On Tue, May 26, 2026 at 17:17:10 +0200, Denis V. Lunev wrote:
> qemuDomainMakeCPUMigratable() strips features marked added='yes' (in
> src/cpu_map/x86_*.xml) from the migration cookie when the source CPU
> was specified as host-model. The intent was libvirt-protocol compat
> with older destinations; the cost is guest CPU compat, paid silently
> on every migration.
Sigh, yeah there's still (at least) one thing missing around vmx
migration...
> Every Intel x86 CPU model from Westmere through Sapphire Rapids
> carries 60+ added='yes' features, including
> vmx-exit-load-perf-global-ctrl and vmx-entry-load-perf-global-ctrl
> that control the LOAD_IA32_PERF_GLOBAL_CTRL allowed-1 bits of
> MSR_IA32_VMX_{EXIT,ENTRY}_CTLS. A host-model live migration on any
> of these models drops those features from the destination's qemu
> argv.
Yeah, unless those vmx features are explicitly specified in the domain
XML, libvirt adds them according to what QEMU enabled based on the -cpu
command line and then removes them during migration. The assumption is
that if QEMU automatically added them on the source host, it will also
add them on the destination host.
> Modern qemu gates the nested VMX capability MSRs on the explicit -cpu
> list, so the guest's MSR view shifts.
What exactly "modern qemu" means? Do you have an exact version? Anyway,
this sounds like a QEMU bug to me. If a combination of -cpu command line
and a machine type enabled the features on the source, the same
combination should enable them on the source as well. The machine type
does not change during migration and treating vmx features shouldn't
change either.
> Drop the strip. If a destination libvirt does not know a feature in
> the cookie, its parser rejects the migration with a precise
> unknown-feature error: operators can upgrade or narrow the source
> CPU definition. Either is visible; the status quo is not.

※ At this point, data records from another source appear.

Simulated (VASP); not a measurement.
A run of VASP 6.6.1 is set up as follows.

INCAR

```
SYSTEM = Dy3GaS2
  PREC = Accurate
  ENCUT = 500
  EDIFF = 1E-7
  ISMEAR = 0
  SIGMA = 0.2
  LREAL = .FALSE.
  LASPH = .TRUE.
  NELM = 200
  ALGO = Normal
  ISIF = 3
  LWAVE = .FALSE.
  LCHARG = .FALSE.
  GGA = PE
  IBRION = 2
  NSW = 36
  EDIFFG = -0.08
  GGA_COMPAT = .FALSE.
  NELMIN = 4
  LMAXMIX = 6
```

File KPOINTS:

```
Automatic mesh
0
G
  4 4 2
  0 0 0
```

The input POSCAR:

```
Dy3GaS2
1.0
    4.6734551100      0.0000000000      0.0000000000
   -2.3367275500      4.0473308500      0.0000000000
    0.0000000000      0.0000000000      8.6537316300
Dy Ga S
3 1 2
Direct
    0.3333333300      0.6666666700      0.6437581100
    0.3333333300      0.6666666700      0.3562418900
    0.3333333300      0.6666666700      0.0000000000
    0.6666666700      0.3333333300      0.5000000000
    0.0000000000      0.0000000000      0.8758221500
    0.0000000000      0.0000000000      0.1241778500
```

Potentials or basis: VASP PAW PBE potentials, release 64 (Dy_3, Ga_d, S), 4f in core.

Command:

The problem is old libvirt was not tracking vmx features at all and thus
any domain started on new libvirt would fail to migrate to an older
libvirt. If a user explicitly required a vmx feature in domain XML, old
libvirt would correctly refuse incoming migration because of an unknown
CPU feature. But it's new libvirt suddenly recognizing features QEMU
always enabled and adding them to domain XML. We always deal with such
situation by dropping the automatically added XML elements for migration
compatibility.
> This effectively reverts 14d3517410 ("qemu: domain: Drop added
> features from migratable CPU") together with its follow-up
> aae8a5774b ("qemu: Drop vmx-* from migratable CPU model only when
> origCPU is set"), and removes the now-unused origCPU plumbing in
> qemuDomainMakeCPUMigratable() and its callers.
Unfortunately this is not the correct solution. We don't have a policy
for backward migration compatibility with old libvirt so we should keep
the compatibility as long as the domain XML does not contain anything
unknown to the old libvirt.
That said, we're missing a code that would transfer all the removed vmx
flags in a migration cookie to make sure new libvirt can see the exact
CPU definition and thus can explicitly request all the vmx features the
source QEMU added.
Jirka